Question

The time period of a freely suspended magnet is $2sec$. If it is broken in length into two equal parts and one part is suspended in the same way, then its time period will be

• A. $4sec$
• B. $\sqrt{2}sec$
• C. $2sec$
• D. $1sec$

Answer 1

The correct option is D

$1sec$

The explanation for the correct option:

Step 1: Given data

The time period of a freely suspended magnet, $\mathrm{T}=2\sec$

Number of cuts, $\mathrm{n}=2$

Step 2: To find

We have to determine the time period of a freely suspended magnet after the partition.

Step 3: Calculation

We know the time period of oscillation of a freely suspended magnet is,

$\mathrm{T}=2\mathrm{\pi }\sqrt{\frac{\mathrm{I}}{\mathrm{MB}}}$

Here,

$\mathrm{I}$ is the moment of inertia.

$\mathrm{M}$ is the magnetic moment.

$\mathrm{B}$ is the horizontal component of the earth’s magnetic field.

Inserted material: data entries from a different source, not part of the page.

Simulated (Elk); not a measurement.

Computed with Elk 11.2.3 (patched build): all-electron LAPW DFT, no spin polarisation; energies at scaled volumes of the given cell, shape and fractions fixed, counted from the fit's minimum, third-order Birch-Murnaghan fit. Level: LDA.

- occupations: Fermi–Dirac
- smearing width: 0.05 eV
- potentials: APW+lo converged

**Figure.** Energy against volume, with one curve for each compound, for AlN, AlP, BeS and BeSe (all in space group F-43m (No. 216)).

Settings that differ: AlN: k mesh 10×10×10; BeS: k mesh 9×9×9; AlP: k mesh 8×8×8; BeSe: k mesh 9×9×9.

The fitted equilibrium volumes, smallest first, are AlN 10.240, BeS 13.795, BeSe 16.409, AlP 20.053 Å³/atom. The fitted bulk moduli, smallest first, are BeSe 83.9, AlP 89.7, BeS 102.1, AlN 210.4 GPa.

From the above equation, whenever a freely suspended magnet is cut into n equivalent parts and one of them is suspended in an identical manner, its time duration is:

$\mathrm{T}\text{'}=\frac{\mathrm{T}}{\mathrm{n}}$

Here,

T' is the new time period.

T is the original time period.

n is the number of cuts.

By substituting the values in the formula, we get

$$\begin{gathered} =\frac{2}{2} \\ =1\sec \end{gathered}$$

Therefore, the time period will be $1sec$.